Really? I honestly just don't believe this... if I were to believe this, I think I'd have to conclude the world is just too broken to bother rescuing.
It takes a lot more effort to collect multiple metrics along different axes, understand the skew/bias of them and make an informed decision.
Visibility and ease of consumption are the most important aspects of a metric if you want people to use it.
What did I miss? What's the best answer you've ever heard? How do you evaluate 3rd party dependencies?
I prefer to look at the recent commits, or any recent activity on the repo's issues, but I would like to know what else can be used as an indicator.
Of course there can be libraries that are more or less "finished", so the last commit/frequency of commits isn't on its own a deciding factor, but in proper context/holistically it is definitely an important metric!
Contributors is the most informative page for me. So many projects are 1 man show basically all the time. I don't mind that, it means passion, but it also mean it can dissaper any moment depending on circumstances.
I also look into issue details to see how maintainers communicate with community members that do due dilligence before aksing for help.
Stars only mean something because of the people who do. They're the ones leading the herd. If you're just going off the social signals, then you're just monitoring where the herd is going.
The main question I'm asking myself while looking at the code is: if I had to fork this thing and maintain it myself, how would I feel about it? Because sometimes that happens.
I actually blogged my answer to that exact question recently (shameless plug):
The enterprises I deal with cared almost exclusively about stuff like license choices, support contract options, and "invoice billing" ;P. The vetting process I've dealt with at VCs was intense, having worked both sides of that situation; and I know multiple people who have worked data science jobs at such firms to try to better select investments. As for a "talented professional", I can pretty much guarantee they are going to look at your codebase, not the number of stars it has, while they evaluate any number of more reasonable things to judge an opportunity on (commute, pay, management style, etc.). A key property of competent deciders is that they aren't using trivial metrics.
(When I was in high school, I used to work for a pre-Internet company that helped people pre-filter interview candidates for ads posted in classified sections of newspapers and what they did was have questions like this that could be asked by people well before they reached your calendar for an interview.)
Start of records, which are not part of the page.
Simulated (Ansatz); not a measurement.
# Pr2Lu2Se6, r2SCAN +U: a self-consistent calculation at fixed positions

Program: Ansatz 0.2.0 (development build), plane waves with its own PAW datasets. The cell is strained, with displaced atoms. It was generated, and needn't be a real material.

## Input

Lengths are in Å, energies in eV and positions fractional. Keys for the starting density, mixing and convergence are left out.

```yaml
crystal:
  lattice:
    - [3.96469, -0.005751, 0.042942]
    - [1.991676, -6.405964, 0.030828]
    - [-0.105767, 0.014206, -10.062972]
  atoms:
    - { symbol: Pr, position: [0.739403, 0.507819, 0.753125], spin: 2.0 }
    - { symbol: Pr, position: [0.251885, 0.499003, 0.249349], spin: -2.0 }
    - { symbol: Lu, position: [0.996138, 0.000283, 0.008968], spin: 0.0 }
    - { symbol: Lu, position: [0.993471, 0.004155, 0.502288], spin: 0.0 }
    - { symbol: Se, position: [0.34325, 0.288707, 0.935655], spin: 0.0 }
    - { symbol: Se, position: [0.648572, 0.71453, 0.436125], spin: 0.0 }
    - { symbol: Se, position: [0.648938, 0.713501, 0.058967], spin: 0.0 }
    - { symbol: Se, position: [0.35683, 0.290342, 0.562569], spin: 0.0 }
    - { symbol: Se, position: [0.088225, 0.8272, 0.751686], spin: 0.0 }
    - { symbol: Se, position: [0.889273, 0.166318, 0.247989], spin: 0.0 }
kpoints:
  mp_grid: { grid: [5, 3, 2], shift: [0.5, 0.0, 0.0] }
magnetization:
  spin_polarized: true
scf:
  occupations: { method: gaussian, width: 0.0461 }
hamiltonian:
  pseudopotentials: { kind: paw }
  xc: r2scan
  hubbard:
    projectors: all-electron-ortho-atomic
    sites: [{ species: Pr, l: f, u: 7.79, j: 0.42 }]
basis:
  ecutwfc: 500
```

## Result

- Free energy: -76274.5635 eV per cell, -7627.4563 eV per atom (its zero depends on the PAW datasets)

I'd like the project to not introduce security vulnerabilities or bugs into my code. I thereby care what language it was written in, what libraries they use, what their testing and QA/CI process is, and whether it is being used by any "critical" projects (like, if that library is embedded in Chrome, you have to bet there are tons of people like me every day trying to hack it).
As part of that, I care about if the project takes a cavalier attitude towards contributions: if I see a number of pull requests from random "contributors" being casually accepted, that is going to be a major major red flag; if possible, I want to see a core team doing most of the development and integration (and not merely most of the "review", add I see in some projects where the people in charge feel above doing work).
I definitely care that the project is being maintained and that there are people paying attention to issues, and it needs to have a culture of taking bug reports seriously... nothing is more dangerous than a project that tries to pretend they are responsive using bots to "automatically close" issues: I'd rather see bugs open for years than worry a critical issue was reported and subsequently lost.
I am certainly curious how work on the project is funded and whether I can trust that its license is going to hold constant over time: I don't want to end up relying on a dependency that is really the pet project of a small startup that is either going to disappear next year or will decide to redirect development to a closed-source fork. I'd thereby also prefer the project be run by a core committee of participants from multiple companies.
I honestly can't imagine caring two shits about how many stars a project had on GitHub... hell: what if the project isn't even on GitHub? What then? Do you just give up and decide it sucks? A world where everyone feels any incentive at all to put their code on a centralized platform is one where we have all failed as stewards of the future of software :(.
If you avoid building on something that's constantly shifting (the web) then the need to update goes down significantly.